The alternative? Inspiring applicants to find you by using content to build a well-regarded employer brand.
This approach takes time to bear fruit, but it’s well worth the trouble. Organizations with a well-known employer brand don’t have to spend money on job boards or scale automated cold outreach into the hundreds of thousands. Instead, value-based content drives their recruitment strategy—and it doesn’t have to cost a penny.
Read on to learn why planting the seeds of a content strategy now will put you miles ahead of the competition tomorrow.
Job boards are inefficient, especially at scale
The problem with job boards, Nathan argues, is that they work—they just don’t work very well. One person in 100 might convert into a candidate for an open position, which leads already-overworked recruiters to a process of reasoning that looks like this:
If 100 cold contacts yield one candidate, 3,000 cold contacts should yield 30. Let’s scale our outreach with automation! We’ll meet our hiring quota with room to spare.
Sure, the math adds up. But too many TA teams never look beyond the numbers game of job boards and cold outbounds even though it’s an inefficient way to recruit.
With overwhelmed recruitment teams already working overtime to keep up with hiring in today’s environment, efficiency is everything.
A numbers-first strategy also comes with long-term negatives. It doesn’t take long to burn through an entire marketplace—alienating most candidates along the way—with the wrong approach. And attrition from wrong-fit candidates who weren’t disqualified at the right time makes constant hiring a self-fulfilling prophecy.
Nathan founded peoplepipe to replace transactional, reactive hiring with something better, helping in-house teams connect with candidates and provide the top-of-funnel insight they need to self-convert.
He evangelizes meeting prospective candidates where they are, which isn’t always on job boards: “When I’ve been unhappy in a role, the last thing I do is go home and want to scroll through Indeed. When people get home after a crap day at work, they’re probably scrolling through Facebook or TikTok trying to have that little moment of escapism.”
Content marketing as a recruitment strategy
Nathan has the utmost confidence in content as a recruitment strategy because he’s seen the benefits firsthand.
Early in 2021, peoplepipe decided to stop all spending on job boards. Instead, they went all-in on a social media and content marketing strategy. They got active on Facebook, YouTube, and Instagram, hosted micro-events like webinars and live streams, posted thought leadership on LinkedIn, and generally handed out as much free advice as they could.
Within three months, they saw tremendous results. Social media filled their talent acquisition funnel, and they got more candidates than they knew what to do with. Over time, the results were exponential. Every person who liked their content told their network, and word of mouth grew peoplepipe’s recruitment strategy for them.
“You’re almost creating this army of advocates outside the business who are becoming your recruiters,” Nathan says.
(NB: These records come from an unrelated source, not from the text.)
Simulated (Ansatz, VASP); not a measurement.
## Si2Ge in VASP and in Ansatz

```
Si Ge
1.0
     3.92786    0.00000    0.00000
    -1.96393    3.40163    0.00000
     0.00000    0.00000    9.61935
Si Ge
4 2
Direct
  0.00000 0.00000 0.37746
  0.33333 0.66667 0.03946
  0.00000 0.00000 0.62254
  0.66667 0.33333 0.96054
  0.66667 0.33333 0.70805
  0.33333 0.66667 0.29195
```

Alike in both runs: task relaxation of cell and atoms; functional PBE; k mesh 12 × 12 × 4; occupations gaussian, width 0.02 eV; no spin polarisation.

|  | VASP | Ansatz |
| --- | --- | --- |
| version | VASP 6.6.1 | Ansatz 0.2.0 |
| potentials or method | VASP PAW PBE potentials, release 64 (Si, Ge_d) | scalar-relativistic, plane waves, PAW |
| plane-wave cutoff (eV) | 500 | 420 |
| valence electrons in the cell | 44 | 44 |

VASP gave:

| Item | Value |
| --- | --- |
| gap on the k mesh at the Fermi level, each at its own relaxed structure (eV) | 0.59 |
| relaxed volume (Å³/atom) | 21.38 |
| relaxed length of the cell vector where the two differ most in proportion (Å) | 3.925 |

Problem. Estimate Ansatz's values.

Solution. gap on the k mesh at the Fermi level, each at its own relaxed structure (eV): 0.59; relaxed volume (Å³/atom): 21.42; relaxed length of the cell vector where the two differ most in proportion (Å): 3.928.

While it isn’t always possible to avoid reactive hiring strategies altogether, Nathan believes that content belongs at the heart of every good recruitment plan. Here are his top takeaways for how to get started:
- Give value first: Peoplepipe doesn’t talk at all about vacancies. Instead, they focus on thought leadership and delivering value to their audience. Identify a knowledgeable CTO or senior engineer on staff and collaborate with them to share sought-after knowledge with your community.
- Know your audience: Some of the best insight comes from listening. Join industry-focused Facebook groups or subreddits and listen to what people say. Pay attention to the challenges they’re facing, then seek to solve them. Prospects are guaranteed to find you if you directly answer their questions with your content.
- Ditch the low-hanging fruit: Traditional reactive practices are appealing because they’re firmly within a recruiter’s comfort zone and automation makes them easy to scale. But reinvesting even a small portion of the time and budget you’d spend on job boards into long-form content and market education pays massive dividends. After some lead time, the pipeline will build itself.
- Balance is key: You don’t have to go all-in on one strategy or another, and testing out content doesn’t mean you have to shut down your job board strategy overnight. It takes time to identify the right platforms and content for your business, so ease in with a hybrid approach and test as you go. Redistribute and repurpose content across platforms to see what sticks and what doesn’t.
- Give it at least three months: Nathan believes that companies can build a compelling employer brand in just three months, assuming they invest their time and energy wisely. If you’re getting a slow start on views or clicks, you can run paid campaigns on social media to accelerate your timeline. Peoplepipe saw significant traffic after just three months and overtook their previous year’s figures at the six-month mark.
If you build it, they will come
For organizations who have never dabbled in content marketing before, the first step can feel daunting. But Nathan encourages talent acquisition teams to try anyway. “You don’t have to rip up the rulebook today,” he says.
As a first step, sit down with a subject matter expert in your organization and speak to them about the most significant challenge they’re facing or industry issues that are top of mind. (Often, this is related to tech hiring.) Once you understand your audience’s pain points, you can create content that addresses them directly.
Next, host one or two micro-events around those topics. Create a podcast, write a blog, host a webinar, or release a video. This takes less time than you think; peoplepipe spends about an hour a day on content. And you don’t have to pitch your entire legacy recruitment process in the meantime, either.
If your team isn’t jam-packed with enthusiastic content creators, don’t worry. Here are a few other options:
- Engage in community outreach: Pinpoint has run a coding program in Jersey, an island without much technical opportunity for aspiring engineers, for about seven years. Our volunteer staff spends two evenings a week leading a training program designed to provide students with the basic skills they need to find entry-level work in tech. The benefits of this program can’t be quantified: community goodwill, an ever-expanding network, and off-the-charts job satisfaction for the employees who participate.
- Outsource content creation: There are writers, YouTubers, and podcasters aplenty looking to hone their skills and find more outlets for their content. If you’ve got the message but not the creative chops, pay a budding content creator a small fee to generate a podcast, video, or blog post on your behalf.
- Pay to play: If you’re willing to redirect some of your advertising spend into social, investing some money on paid social can help jump-start your exposure and put you in front of more candidates in a less crowded marketplace.
- Uplevel your cold outreach: If job boards are central to your strategy, content still matters. Data shows that candidates who use job boards often don’t even look at company or role information until they receive initial contact from a potential employer. That first message is your opportunity to tell your story and share your employer brand in a memorable way.